Tuesday, July 16, 2013

'Virtual' Romanistan the way forward

The commemoration of the murder of Romani prisoners by the Nazis in the Auschwitz concentration camp in August 1944 is a chance to reflect on the future of the Romani people in the UK and around the world. But instead of being overwhelmed by their history, Roma campaigners see their history as offering a way forward not only for themselves, but for the world community.

For the first time, the Nazi genocide of their people, the Porajmos (destruction), is being linked to a ceremony in Hiroshima to remember victims of the atomic bomb dropped on the city.The event is timely. It comes just as the European Roma Rights Centre has detailed attacks against Romas in Hungary, Bulgaria and the Czech and Slovak Republics.
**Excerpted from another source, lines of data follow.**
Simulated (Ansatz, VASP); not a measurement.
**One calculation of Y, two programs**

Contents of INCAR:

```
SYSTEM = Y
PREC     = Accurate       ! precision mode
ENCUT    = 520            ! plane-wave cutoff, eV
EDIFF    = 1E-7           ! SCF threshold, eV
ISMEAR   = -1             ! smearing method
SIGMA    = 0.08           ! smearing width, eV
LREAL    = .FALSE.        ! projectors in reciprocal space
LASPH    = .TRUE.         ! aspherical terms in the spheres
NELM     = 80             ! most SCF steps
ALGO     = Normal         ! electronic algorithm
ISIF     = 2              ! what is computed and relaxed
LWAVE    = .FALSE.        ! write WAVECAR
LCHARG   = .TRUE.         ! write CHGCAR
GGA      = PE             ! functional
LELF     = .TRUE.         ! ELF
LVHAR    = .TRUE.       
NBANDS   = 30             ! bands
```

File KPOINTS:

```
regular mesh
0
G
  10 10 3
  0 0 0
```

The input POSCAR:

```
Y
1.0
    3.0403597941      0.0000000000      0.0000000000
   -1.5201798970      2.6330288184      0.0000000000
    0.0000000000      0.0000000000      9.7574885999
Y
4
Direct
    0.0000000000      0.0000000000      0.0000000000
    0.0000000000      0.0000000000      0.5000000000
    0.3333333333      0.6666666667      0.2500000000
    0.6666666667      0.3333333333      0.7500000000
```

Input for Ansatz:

In these and other EU countries, including Italy, a wholesale suppression is “operated from behind a smokescreen of rules over documentation, planning law and even people trafficking,” says campaigner Grattan Puxon,

Amongst the acts of violence are firebombings, shooting, stabbings and beatings, which have left eight people dead and many others injured. The report says there is an increasingly racist climate and that offenders are not being successfully prosecuted.

And lest we think the UK is exempt from anti-Roma attitudes, prejudice is being fuelled by Channel 4’s “observational documentary” Big Fat Gypsy Wedding, now being marketed around Europe. UK Romani campaigners are rightly enraged by the humiliating depiction of Irish and English Travellers and Romany Gypsies in this crass portrayal of their culture. 

Mike Doherty, of the Irish Travellers Movement, in a penetrating deconstruction of BFGW, describes it as “car-crash television that feeds into - and inflames - the extremely visible political and social conflict around Gypsy and Traveller site provision in the UK and nods towards…the death of the idea of multiculturalism.  in Europe”. He adds:

“It uses sleight of hand to allow the viewer to laugh at cartoonish and seemingly racist representations of some of the most marginalised and persecuted ethnic minorities... the prejudiced tropes fly thick and fast.”   

Romas see the 1971 World Romani Congress, held in Orpington near London, as a key historical moment, which placed their culture on the map. It established April 8 as Roma Nation Day. Then in 2000, the Fifth Romani World Congress put forward a ground-breaking claim: non-territorial nationhood.

An extraordinary statement in 2001 rejected the “consubstantiation” of concepts of state and nation, which, it said “is still leading to tragedies, wars, disasters and massacres”.

The history of the nomadic Roma nation cuts through the merging of state and nation. The Roma nation’s dream, could offer to the world community and individuals belonging to other nations a new way for the “new world” of the 21st century, it added.

Granting the Roma’s request for nationhood, the statement proposes, could enable all of humanity to make a substantial step forward. “We offer our culture, our tradition, the resource which is in our historic refusal to search for a state: the most appropriate awareness of the contemporary world.”

Puxon, spokesperson for the  April 8 movement, is calling for co-ordinated mass action, voter power and an “upgrade in self-representation”. He notes that anti-Roma injustice and abuse is being confronted by activists in Germany, Paris, Prague and Skopje.

Roma numbers within the European Union are set to double by 2050. Puxon believes this will make their demands irresistible. But, alongside other people’s movements, Roma writer Ronald Lee’s dream of a Romanistan – a nation with or without a token state – is gaining momentum.

As Puxon notes, “long-term survival has been the single greatest achievement of the scattered Romani communities” but now the communities can come together to create a virtual Romanistan.